Yes I agree with these comments. The JDA is by no means perfect. It could hardly be otherwise given that people like David Feldman and other quasi Zionists helped draw it up. However it is night and day better than the IHRA.

Unlike the IHRA it gives a crystal clear definition of what anti-Semitism is and that is hostility to, discrimination and violence against Jews. That seems to me to be a perfectly good summation of what anti-Semitism is.

Unlike the IHRA it is about anti-Semitism not anti-Zionism and it doesn’t attempt to conflate the two through trickery and assumptions about the ‘democratic’ nature of Israel.

I have in my blog attempted to delineate the limitations of the JDA and where I disagree with it. However these disagreements are minor. More importantly it has given us a valuable weapon to use against the IHRA and to say to universities and other bodies that if they are serious about anti-Semitism then they will say goodbye to the IHRA and adopt the JDA. See

https://azvsas.blogspot.com/2021/03/why-we-should-critically-welcome.html

Recent developments in the U.S.:
City University students vote to reject IHRA definition of antisemitism | Jewish News (timesofisrael.com)

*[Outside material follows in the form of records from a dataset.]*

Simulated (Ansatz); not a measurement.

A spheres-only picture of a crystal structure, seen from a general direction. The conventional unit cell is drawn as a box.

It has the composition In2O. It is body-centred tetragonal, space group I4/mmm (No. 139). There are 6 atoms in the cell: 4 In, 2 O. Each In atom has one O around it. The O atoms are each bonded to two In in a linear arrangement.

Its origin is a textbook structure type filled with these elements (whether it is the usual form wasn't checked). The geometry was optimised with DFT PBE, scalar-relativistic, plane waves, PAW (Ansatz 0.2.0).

“City University students vote to reject IHRA definition of antisemitism” Jewish News

“Students’ Union votes to reject definition in campus-wide referendum despite campaign from Jewish groups” by Josh Salisbury, March 29/21

“Students at City University have voted to reject the International Holocaust Remembrance Alliance (IHRA) definition of antisemitism in a campus-wide referendum.

“Some 671 students voted to reject the definition on Friday compared to 260 opposed, despite campaigns from Jewish groups for universities to adopt the IHRA definition.

“A visiting Jewish academic at the university told Jewish News he believed the motion would lead to a ‘hostile environment’ for Jewish staff and students.

“’I feel it’s creating a hostile environment for Jewish students and staff at the university,’ said the academic, who didn’t wish to be named. ‘It’s an insult not to adopt it.’

“But the staff union at the university, the UCU, earlier this month urged the university to reject the definition, citing free speech concerns.

“’We believe that the IHRA working definition, especially several of its ‘illustrative examples’ are deeply flawed and not fit for purpose,’ said the branch in a letter.

“The motion, ‘Should the University reject the IHRA Definition of antisemitism? was carried in favour on Friday.

“The student body will now urge the university to reject the definition in its consultation. 

“’The Union would like to thank campaigners and students from across the University who engaged in this referendum, particularly given the strength of views and lived experiences on both sides of the argument,’ said the students’ union in a statement on its website. 

“’We are committed to working with all students affected by this referendum to ensure the services of the Union are inclusive to all students.’

“The education secretary, Gavin Williamson, has previously warned of funding cuts to universities which see antisemitic incidents on campus and refuse to adopt the IHRA definition.

“The students’ union has been contacted for comment.”

The JDA is good in that you can, by contrast with the IHRA, see clearly where the actual definition ends and where commentary begins. But JDA doesn’t seem to me to do much better than IHRA in explaining why its examples fall under the definition stated. Do all sweeping negative generalisations, directed against any ‘population’ whatever, exceed the evidence and therefore express prejudice? Would they require no more than a bit of nuance and careful statement to avoid being called ‘sweeping’ and thus being called ‘prejudiced’?
The final para seems to say that unreasonable rhetoric on these matters is not necessarily racist or anti-S, but that seems to conflict with the earlier statement. What is expressed by unreasonable or unreasonably expressed political speech? There are almost bound to be some sweeping generalisations and surely bound to be some prejudice at work. Unargued assertions of this kind are characteristic of IHRA and may not be very helpful even when those making them have hearts in the right place.